BETHEL — Despite Tropical Storm Arthur’s winds knocking over displays and exhibit canopies, Saturday’s 25th annual Bethel Art Fair was attracting sizable crowds.

Many people were buying art being sold by 51 exhibitors of paintings, photography and artisanship. This is also the first year the event, held by the Mahoosuc Arts Council on the Bethel Common, will also be open from 9 a.m. to 4 p.m. on Sunday.

“This is the 25th annual Bethel Art Fair, and we’re really excited that this year we’ve expanded to two days,” Aranka Matolcsy, executive director of the Mahoosuc Arts Council, said Saturday afternoon.

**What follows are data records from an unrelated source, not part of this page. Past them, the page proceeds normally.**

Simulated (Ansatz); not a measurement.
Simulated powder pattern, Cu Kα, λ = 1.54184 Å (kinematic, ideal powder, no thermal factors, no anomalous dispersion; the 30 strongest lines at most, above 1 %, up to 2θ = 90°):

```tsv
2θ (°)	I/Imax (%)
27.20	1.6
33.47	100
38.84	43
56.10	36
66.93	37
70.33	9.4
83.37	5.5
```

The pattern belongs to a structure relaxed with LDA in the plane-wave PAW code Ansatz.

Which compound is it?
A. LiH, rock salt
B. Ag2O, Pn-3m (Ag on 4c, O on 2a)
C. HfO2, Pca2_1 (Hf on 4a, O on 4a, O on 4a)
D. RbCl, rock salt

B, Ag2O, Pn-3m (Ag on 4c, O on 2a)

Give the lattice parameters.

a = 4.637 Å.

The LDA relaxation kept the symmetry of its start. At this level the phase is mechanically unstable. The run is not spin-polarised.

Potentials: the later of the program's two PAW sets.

“So we have 51 exhibitors here today, and we’ll have 36 exhibitors here tomorrow and a full day of live entertainment and fireworks at dark,” she said. “There’s some really talented artists here.”

The fireworks were supposed to be held on Saturday night behind The Bethel Inn & Country Club, but they were rescheduled to Sunday evening at the same venue, she said.

Sunday’s live entertainment features a Punch & Judy Show, Brad Hooper, Mary the Ukelady, Doug Alford, Just Us Two, Rijah Newell and Terry Swett.


“And we’re thrilled to see that the crowds are increased over last year, despite the weather, and we’re really excited and encourage everyone to come out,” she said. “The crowd has been great today — it really has.”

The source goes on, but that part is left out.